The BBC has come under fire for its ethics guidance which suggests that modern phrases such as "common era" (CE) and "before common era" (BCE) should be used in place of the more traditional, Christian terms "before Christ" (BC) and "anno domini" (AD), so as not to cause offence to non-Christians.
The proposal has been roundly criticised by both Christian traditionalists and some of the broadcaster's well-known stars. The former Bishop of Rochester, Dr Michael Nazir-Ali believes that the move "amounts to the dumbing down of the Christian basis of our culture, language and history."
Andrew Marr has defended using the more traditional terms saying: "I say AD and BC because that's what I understand. I don't know what the 'common era' is. Why is it the 'common era' in 20AD and it wasn't the 'common era' in 20BC?" John Humphrys, presenter of BBC Radio 4's Today programme and Mastermind, agreed saying "I will continue to use AD and BC because I don't see a problem. They are terms which most people use and are clearly understood."

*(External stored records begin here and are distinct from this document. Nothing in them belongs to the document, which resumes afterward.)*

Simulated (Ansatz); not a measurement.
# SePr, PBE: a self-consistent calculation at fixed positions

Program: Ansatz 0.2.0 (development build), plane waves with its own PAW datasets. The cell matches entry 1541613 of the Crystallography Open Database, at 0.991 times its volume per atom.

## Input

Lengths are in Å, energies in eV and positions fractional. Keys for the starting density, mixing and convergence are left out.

Even London mayor, Boris Johnson has had his say over the controversy in his column for today's Telegraph calling it "absolute drivel." He goes on to describe the proposal as "puerile political correctness" and urges all readers "to get out their Basildon Bond and hit the emails."
In a statement issued by the broadcaster's religious and ethics department it said "as the BBC is committed to impartiality it is appropriate that we use terms that do not offend or alienate non-Christians." However, it denied that it was forcing producers to adopt the more secular terms and instead claimed that producers were free to choose the terms they wanted to use.